Google was hit by a phishing attack last week, as attackers used Google’s web app platform to publish an app seemingly named as ‘Google Docs’, tricking users into thinking that it’s the legitimate Google service.
It took a mere three hours for Google to blacklist the offending web app; the next day, Google rolled out an update for Gmail to better warn users about phishing links.
Today, the Mountain View giant has announced an update to its approach with regards to the publishing process for web apps that request user data.
The company notes that while its API’s user data policy states that “apps must not mislead users” and that their names “should be unique to [the] application and should not copy others”, the process of enforcing this policy have been lackluster. To fix that, Google is updating its web app publishing process, its risk assessment systems, as well as the user-facing consent page for apps.

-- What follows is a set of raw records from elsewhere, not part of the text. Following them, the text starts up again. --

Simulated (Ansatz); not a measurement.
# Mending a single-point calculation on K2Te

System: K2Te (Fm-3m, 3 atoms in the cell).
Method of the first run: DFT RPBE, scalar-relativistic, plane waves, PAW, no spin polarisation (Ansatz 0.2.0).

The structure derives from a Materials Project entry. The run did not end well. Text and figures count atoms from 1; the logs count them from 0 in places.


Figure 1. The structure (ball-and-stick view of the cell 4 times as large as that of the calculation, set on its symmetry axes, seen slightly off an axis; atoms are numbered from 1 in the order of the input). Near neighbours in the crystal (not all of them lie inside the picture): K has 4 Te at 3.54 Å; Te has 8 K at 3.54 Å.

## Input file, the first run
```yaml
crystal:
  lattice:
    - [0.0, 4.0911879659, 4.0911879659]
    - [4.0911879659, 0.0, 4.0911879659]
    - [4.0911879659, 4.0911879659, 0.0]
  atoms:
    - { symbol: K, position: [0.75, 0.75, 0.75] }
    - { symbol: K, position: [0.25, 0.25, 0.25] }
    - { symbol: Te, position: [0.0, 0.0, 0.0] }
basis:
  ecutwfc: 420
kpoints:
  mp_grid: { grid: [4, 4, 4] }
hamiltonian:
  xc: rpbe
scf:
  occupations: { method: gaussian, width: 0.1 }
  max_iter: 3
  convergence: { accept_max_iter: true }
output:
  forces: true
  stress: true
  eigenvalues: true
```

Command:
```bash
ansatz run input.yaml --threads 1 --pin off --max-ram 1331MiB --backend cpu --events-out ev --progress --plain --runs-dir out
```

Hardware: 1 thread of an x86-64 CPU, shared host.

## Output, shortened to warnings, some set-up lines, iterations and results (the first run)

As far as the average user is concerned – nothing changes. But, developers might notice delays in publishing or modifying their web apps.
As an example, subject to how the new risk assessment process feels about a web app, some web apps might require a manual review by Google before publishing publicly. Developers will have to manually request said review during an app’s testing phase, and Google may take up to 7 days to give its nod; until approved, the app will only work for the owner, editor, and additional testers. The average user will not be able to provide permission to use their data until an app has been approved.
These changes are sure to help prevent a repeat of such phishing attacks. Google didn’t state if any more changes were coming to the user-facing consent page, but hopefully, a change to highlight the app publisher’s name more prominently is in the works.